This matters because it reframes what "progress in coding" actually means. We're not witnessing AI suddenly acquiring new cognitive capabilities. We're watching text models get better at a task that was always within their wheelhouse. Code is text. Syntax is pattern. The surprise isn't that today's models write better code — it's that we keep mistaking incremental improvement for qualitative transformation.

The big bang wasn't a glimpse of AGI. It was a demonstration of how far text modeling could go — and we're still exploring that same territory.

Coding Is Messy — and Only Parts of It Are Automatable

Real-world software engineering is not clean or well-defined.

It involves vague requirements, shifting priorities, legacy systems, unclear ownership, human disagreement, trade-offs under uncertainty, and constant context switching. Much of the difficulty isn't writing code — it's deciding what should be built, why it matters, and how it fits into a larger system.

Today's coding models are not automating software engineering as a whole. They are automating specific layers of it: writing boilerplate and common patterns, implementing well-specified features, refactoring localized sections of code, translating clear intent into concrete implementations, and solving self-contained problems with known constraints.

These capabilities are extremely valuable, but they represent a shift in abstraction, not the elimination of the role. As lower-level execution becomes cheaper, human engineers move up the stack — toward architecture, system design, integration, prioritization, and judgment under uncertainty.

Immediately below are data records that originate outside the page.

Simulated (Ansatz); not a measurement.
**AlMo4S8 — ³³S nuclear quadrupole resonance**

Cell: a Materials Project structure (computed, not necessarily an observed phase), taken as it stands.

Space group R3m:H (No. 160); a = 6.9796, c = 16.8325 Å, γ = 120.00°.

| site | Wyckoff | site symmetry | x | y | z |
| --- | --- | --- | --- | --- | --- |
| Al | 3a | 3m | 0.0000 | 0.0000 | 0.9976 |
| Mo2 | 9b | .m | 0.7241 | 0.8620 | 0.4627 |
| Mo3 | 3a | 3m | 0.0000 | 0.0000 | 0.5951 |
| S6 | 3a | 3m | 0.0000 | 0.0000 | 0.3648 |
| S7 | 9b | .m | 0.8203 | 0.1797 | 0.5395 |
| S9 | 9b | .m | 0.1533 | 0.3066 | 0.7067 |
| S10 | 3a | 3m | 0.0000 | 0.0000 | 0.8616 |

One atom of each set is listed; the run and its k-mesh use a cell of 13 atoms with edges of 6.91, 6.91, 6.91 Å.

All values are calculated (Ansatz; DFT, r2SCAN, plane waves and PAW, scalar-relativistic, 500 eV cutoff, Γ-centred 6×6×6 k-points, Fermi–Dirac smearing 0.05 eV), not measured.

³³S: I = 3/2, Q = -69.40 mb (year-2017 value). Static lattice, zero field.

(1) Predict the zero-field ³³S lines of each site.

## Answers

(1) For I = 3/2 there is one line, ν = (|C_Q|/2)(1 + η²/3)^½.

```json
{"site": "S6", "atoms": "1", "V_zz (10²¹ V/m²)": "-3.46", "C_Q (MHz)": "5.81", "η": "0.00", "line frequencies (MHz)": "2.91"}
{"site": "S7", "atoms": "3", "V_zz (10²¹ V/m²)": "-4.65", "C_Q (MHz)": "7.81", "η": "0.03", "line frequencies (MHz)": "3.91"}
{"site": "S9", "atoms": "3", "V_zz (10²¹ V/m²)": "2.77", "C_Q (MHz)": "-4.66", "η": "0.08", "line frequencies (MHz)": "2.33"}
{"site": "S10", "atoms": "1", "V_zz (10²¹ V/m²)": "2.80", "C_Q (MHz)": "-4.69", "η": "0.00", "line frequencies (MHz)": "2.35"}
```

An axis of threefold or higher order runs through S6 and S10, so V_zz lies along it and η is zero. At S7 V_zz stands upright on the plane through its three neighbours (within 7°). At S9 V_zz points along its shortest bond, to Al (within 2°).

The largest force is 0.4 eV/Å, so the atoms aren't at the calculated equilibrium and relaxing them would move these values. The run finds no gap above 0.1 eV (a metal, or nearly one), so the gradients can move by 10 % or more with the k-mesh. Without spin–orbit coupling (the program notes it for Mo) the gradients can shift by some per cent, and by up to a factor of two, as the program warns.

Automation doesn't remove the job; it raises the level at which humans operate.

Why Parts of Coding Are Easier to Automate Than Most Knowledge Work

Even though software engineering is messy, some aspects of it have properties that make them especially amenable to automation.

Code is textual and formal. At its core, code is structured text governed by explicit grammar and semantics. Large language models are designed to model text, which makes code a natural extension of their strengths. This doesn't make coding trivial — but it does make certain layers of it far more compressible than work dominated by implicit meaning, subtext, and human interpretation.

Code is highly testable. Software offers unusually strong feedback loops. It compiles or it doesn't. Tests pass or fail. Programs crash or run. This makes it possible to automate iteration and correction at the implementation level. Many white-collar tasks lack anything comparable; feedback is often delayed, subjective, or politically mediated.

Code operates in a bounded environment. A codebase has boundaries. Libraries behave predictably. While systems evolve, the rules don't change arbitrarily mid-task. This boundedness makes portions of coding easier to automate than work that operates in open systems shaped by markets, organizations, and human behavior.

None of this means software engineering is solved. It means some layers are more automatable than others — and those layers happen to be where current AI systems excel.

What Remains Is the Hard Part

As AI takes over more of the execution layer, the center of gravity of engineering work shifts upward. Engineers spend less time translating intent into syntax and more time deciding what should be built, how systems should evolve, and which trade-offs are acceptable.

This residual work is defined by ambiguity and judgment: interpreting incomplete requirements, reconciling conflicting stakeholder goals, designing systems that must adapt over time rather than just function today, managing risk and failure modes rather than optimizing for idealized success paths, and making decisions under uncertainty with limited information and no single correct answer.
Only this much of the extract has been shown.